$n$ dimensional vector space over algebraically closed field has at least $n+1$ $T$-invariant subspaces 
Let $V$ be an $n$-dimensional vector space over an algebraically closed field $F$ and $T:V\rightarrow V$ a linear operator. Show that $V$ has at least $n+1$ $T$-invariant subspaces.

Of course, $0$ and $V$ are always $T$-invariant, so I want to collect another $n-1$ $T$-invariant subspaces.
Since we're working over an algebraically closed field, the characteristic polynomial splits, so the minimal polynomial does too, yielding a Jordan canonical form of $T$, where $T$ can be represented as a diagonal block matrix with Jordan blocks $J_1,\ldots ,J_r$ for $1\leqslant r\leqslant n$, with the size of each Jordan block $J_i$ corresponding to the geometric multiplicity of its corresponding generalized eigenspace $E_i \subset V$.
At this point I know that each generalized eigenspace and all possible direct sums of the generalized eigenspaces correspond to nontrivial $T$-invariant subspaces, which gives another $\sum_{k=1}^r \binom{r}{k}$ $T$-invariant subspaces.
But here I'm stuck since this might not collect enough $T$-invariant subspaces in general if $r$ is small and $n$ is large (e.g. if $T=0$ and $r=1$, though this case can be handled trivially anyway).  Since the Jordan blocks cannot be decomposed any further, how do I find more $T$-invariant subspaces?
Intuitively, I would think to look for kernels of $T$, particularly kernels of $T|_{E_i}$, but I can't quite get a grasp on when we would find a nontrivial kernel for each restricted operator. Any pointers on how to continue?
 A: *

*If the minimal polynomial $f$ doesn't have degree $n$ then there is an eigenvalue such that $\ker(T-a)$ has dimension $\ge 2$ which gives infinitely many 1-dimensional eigenspaces.
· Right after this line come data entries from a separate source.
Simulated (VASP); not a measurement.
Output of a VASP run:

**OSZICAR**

*If $\deg(f)=n$ then the invariant subspaces $W$ are exactly the $\ker(h(T))$ for each $h$ dividing $f$.
(if $u$ strictly divides $v$ which strictly divides $f$ then $\dim(\ker(u(T)))<\dim(\ker(v(T)))<\dim(\ker(f(T)))$, so $\deg f=n$ implies $\dim(\ker(u(T))= \deg u $,
then let $u$ be the minimal polynomial of $T|_W$)
Factorize $f=\prod_j (x-a_j)^{e_j}$ you get $\prod_j (e_j+1)$ invariant subspaces, and it is minimal when $f=(x-a_1)^n$.
A: Consider the Jordan block
$$T = \begin{pmatrix} \lambda & 1 & 0 \\ 0 & \lambda & 1 \\ 0 & 0 & \lambda \end{pmatrix}.$$
Then the ambient vector space $F^3$ has four $T$-invariant subspaces: the zero vector space, the 1-dimensional space spanned by $(1, 0, 0)$, the two-dimensional space spanned by $(1, 0, 0)$ and $(1, 1, 0)$, and the whole space. (In fact it is not important that $T$ is a Jordan block for this to work, it just has to be upper-triangular).
In the general case, decompose an operator $T$ on $F^n$ into Jordan blocks which will give you $n$ nonzero distinct $T$-invariant subspaces by a similar argument, then together with the zero subspace you have $n + 1$ of them.